She can’t wait to move out of her ‘posh’ new suite of offices in Canary Wharf, she says, and move into a cramped wooden cabin on the reconstruction site at the mouth of the old Connaught Tunnel next to Prince Regent DLR station.

“This is going to be my life for the next four years,” the Arizona-born qualified civil engineer proudly tells reporters and photographers she is showing round her tunnel before work begins in July.

“I lobbied for this job when it came up. It’s such a cool job.

“Engineers told me it would be a nightmare—but really it’s a dream. It’s fantastic to remake something as beautiful as this old tunnel. It’s a labour of love.”

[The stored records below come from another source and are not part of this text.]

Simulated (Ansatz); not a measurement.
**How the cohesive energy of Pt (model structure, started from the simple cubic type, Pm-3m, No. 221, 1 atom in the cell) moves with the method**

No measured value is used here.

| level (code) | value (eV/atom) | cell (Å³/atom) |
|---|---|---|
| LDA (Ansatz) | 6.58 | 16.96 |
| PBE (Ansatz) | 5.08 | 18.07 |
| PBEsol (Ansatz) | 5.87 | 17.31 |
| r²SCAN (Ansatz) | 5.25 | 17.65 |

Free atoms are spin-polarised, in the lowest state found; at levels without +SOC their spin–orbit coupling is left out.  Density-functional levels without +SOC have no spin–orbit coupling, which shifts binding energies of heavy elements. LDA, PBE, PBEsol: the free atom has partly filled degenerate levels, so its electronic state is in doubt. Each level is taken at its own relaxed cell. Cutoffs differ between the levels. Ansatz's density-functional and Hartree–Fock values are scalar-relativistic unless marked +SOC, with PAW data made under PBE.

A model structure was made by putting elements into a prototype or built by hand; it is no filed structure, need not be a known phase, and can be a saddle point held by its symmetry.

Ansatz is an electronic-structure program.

The ex-pat American who moved to London with her husband and two teenage sons to take up the post talks lovingly of her tunnel with its carefully-crafted brick lining, first completed in 1878.

The Victorian brickwork is being carefully preserved, as well as the buttressed gradients leading down from the surface at each end, she points out.

The middle section which burrows under the channel connecting the Victoria and the Albert docks, splits into two twin-bores lined with cast-iron plates. This section is having to be enlarged to take the bigger Crossrail trains with their overhead cabling.

It means first laying a massive concrete slab on the bottom of the dock over the tunnel roof, then filling the twin tunnels with millions of tonnes of temporary concrete, to avoid splitting the roof when the reboring starts which might cause flooding from above.

Next, a giant worm-like drill is then brought in to cut through the temporary concrete while a new tunnel-lining is inserted with a greater radius for Crossrail’s larger trains than our Victorian forefathers could have envisaged.

The middle section has already been rebuilt once before, in 1935, when it had to be lowered a few feet because the deeper draught of bigger cargo ships in the docks above kept scraping the tunnel roof.

Exploration work has already been carried out inside the tunnel which last carried trains on the North London Line in 2006. Deep inside, the survey team found an “I love tunnels” graffiti sprayed on the wall. No-one knows who did it.

They also found a two-week-old baby fox, hungry and scared, which has since been handed to the RSPCA to look after. They couldn’t find the mother fox anywhere.

The original North Woolwich railway extension from Canning Town opened in 1847, before the Royal Docks were built. The tunnel was added 40 years later using the ‘cut and cover’ construction method when the docks were being laid out above.

The main Crossrail contract for the tunnel, the second major rebuilding in its 124-year history, was awarded last week to Vinci Construction, which is now putting out sub-contracts and hopes to recruit 100 workers to start in July.

It should be finished by 2015, three years before Crossrail itself opens to passengers, although Vinci is optimistic about getting it done by 2014.

The work goes ahead without disturbing marine traffic above. The cargo ships that packed into the world’s biggest enclosed docks system have not been seen on the Thames since the Royals closed 30 years ago.

Instead, there are luxury yachts and other marine craft, a powerful lobby that insisted the tunnel could only be used for Crossrail if reconstruction work did not disturb the marine traffic above, before the Bill went through Parliament three years ago.

There are also the runways of London City Airport that now occupy the old Albert Dock quayside.

Linda Miller has had to put in ‘sensors’ along the runway and other parts of the docks to make sure her ‘labour of love’ doesn’t disturb the neighbours too much.